Like the other list, except with sad fugee faces.

5. Vince Helmuth and Mark Moundros. Maybe? Though the spread offense seems a wasteland for fullbacks and fellow lumberers, Owen Schmitt's "runaway beer truck" touchdown in the Fiesta Bowl was one more carry than Michigan fullbacks had last year, and Schmitt actually got to, like, carry the ball 46 other times. The Rodriguez system does have a place for a crushing lead blocker who can occasionally accept a dive handoff as part of the triple option, but does either fullback have that sort of ability?

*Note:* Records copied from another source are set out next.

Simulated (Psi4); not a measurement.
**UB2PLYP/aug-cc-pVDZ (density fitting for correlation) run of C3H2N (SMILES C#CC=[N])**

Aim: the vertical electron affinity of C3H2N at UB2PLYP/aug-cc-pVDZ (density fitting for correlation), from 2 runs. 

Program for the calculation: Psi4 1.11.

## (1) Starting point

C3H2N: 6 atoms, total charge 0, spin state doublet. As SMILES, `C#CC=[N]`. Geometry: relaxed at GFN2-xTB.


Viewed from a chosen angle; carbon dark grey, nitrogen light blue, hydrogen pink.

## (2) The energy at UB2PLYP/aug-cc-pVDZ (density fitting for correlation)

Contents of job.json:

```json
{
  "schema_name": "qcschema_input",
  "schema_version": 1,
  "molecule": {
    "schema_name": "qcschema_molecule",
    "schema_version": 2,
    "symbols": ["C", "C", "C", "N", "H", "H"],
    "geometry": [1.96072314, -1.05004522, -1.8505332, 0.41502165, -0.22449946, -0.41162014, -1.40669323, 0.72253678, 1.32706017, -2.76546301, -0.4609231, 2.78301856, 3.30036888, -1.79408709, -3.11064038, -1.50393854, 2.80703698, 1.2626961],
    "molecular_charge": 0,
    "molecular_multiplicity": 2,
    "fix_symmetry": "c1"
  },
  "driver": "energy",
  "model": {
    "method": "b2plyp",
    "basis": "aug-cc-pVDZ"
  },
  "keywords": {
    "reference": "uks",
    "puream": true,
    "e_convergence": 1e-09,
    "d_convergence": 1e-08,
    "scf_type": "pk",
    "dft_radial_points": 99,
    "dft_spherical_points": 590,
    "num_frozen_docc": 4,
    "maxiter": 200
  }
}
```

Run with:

Helmuth might. His final year at Saline he was the Dissolved Salts' main offensive threat, a pounding straight-ahead sort in the vein of Schmitt, and as Rivals #1 incoming fullback that year he has the sort of guru approval you'd like to see. And the offense last year was freakin' nuts for tight ends instead of fullbacks.

You know what? Scratch this. Fullbacks are probably going to be okay.

5. Brandon Graham, Terrance Taylor, Jason Kates, all other defensive lineman and so forth and such and such and so on. OH GOD MAKE IT STOP MAKE THE RUNNING STOP I'M THE SIZE OF A REFRIGERATOR AND MY LIGAMENTS ARE MORE STRETCHED THAN JOAN RIVERS' FACE ZING THAT'S MY ZINGER OH THE PAIN RESUMES NOOOOOOOOOOO

4. Darryl Stonum. Stonum liked Michigan for a lot of reasons, including its inherent Michigan-ness and the presence of high school teammates Troy Woolfolk and Brandon Herron, but high amongst the list of reasons was probably the Michigan tradition of heavily featuring one bionic deathbot wide receiver who goes on to a long and fruitful NFL career.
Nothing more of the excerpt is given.